Libraries Used
Installing third party libraries
!pip install openpyxl
!pip install tweet-preprocessor
Specific corpuses downloaded from NLTK
import nltk
nltk.download('wordnet')
nltk.download('omw-1.4')
import pandas as pd
import preprocessor as p
from nltk.tokenize import TweetTokenizer
from nltk.stem import WordNetLemmatizer
import re
import string
from scipy.special import softmax
import numpy as np
Importing Tweet File
Importing Tweets
Tweets were extracted using RapidMiner. Extracted tweets were exported as Excel file.
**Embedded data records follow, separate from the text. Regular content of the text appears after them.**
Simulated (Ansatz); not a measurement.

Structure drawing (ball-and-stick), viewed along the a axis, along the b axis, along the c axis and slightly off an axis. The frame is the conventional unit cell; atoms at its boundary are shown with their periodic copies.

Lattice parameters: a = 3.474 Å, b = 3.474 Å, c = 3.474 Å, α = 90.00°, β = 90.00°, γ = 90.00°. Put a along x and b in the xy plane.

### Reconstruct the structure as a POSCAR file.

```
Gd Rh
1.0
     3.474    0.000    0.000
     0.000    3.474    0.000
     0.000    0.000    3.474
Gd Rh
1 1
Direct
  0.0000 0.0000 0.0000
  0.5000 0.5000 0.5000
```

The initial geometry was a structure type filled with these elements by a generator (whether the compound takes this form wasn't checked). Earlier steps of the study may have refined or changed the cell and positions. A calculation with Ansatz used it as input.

airasia_twts = pd.read_excel("airasia3.xlsx")
airasia_twts.columns
Removing unwanted columns
Keeping only the text and retweets columns, the rest were removed
airasia_twts.drop(columns=["Created-At", "From-User", "From-User-Id", "To-User","To-User-Id", "Language", "Source", "Geo-Location-Latitude", "Geo-Location-Longitude", "Id" ], inplace=True)
Text Pre-processing
Initialize tokenizers
NLTK has a dedicated tokenizer for Tweets which was used in this project. Inflection of words in Tweets were lemmatized using Lemmatizer
tknzr = TweetTokenizer(preserve_case=False)
lemmatizer = WordNetLemmatizer()
Custom function for cleaning text
Cleaning common tokens in a Tweet such as RT, @ using a library called tweet-preprocessor.
Removing punctuations and digits
Lemmatizing words
def preprocess_tweets(tweet: str):
cleaned_text = p.clean(tweet)
translation_table = str.maketrans('', '', string.punctuation+string.digits)
cleaned_text = cleaned_text.translate(translation_table)
cleaned_text = [(lemmatizer.lemmatize(w)) for w in tknzr.tokenize((cleaned_text))]
return ' '.join(cleaned_text)
airasia_twts.head()
Applying the cleaning function to Tweet column
airasia_twts['Text'] = airasia_twts['Text'].apply(lambda x: preprocess_tweets(x))
Removing duplicated Tweets
Mostly commonly the tweet that has been retweeted were removed
airasia_twts.drop_duplicates(subset=["Text"], inplace=True)
Exporting cleaned file
airasia_twts.to_csv("cleaned_airasia_tweets_1.csv")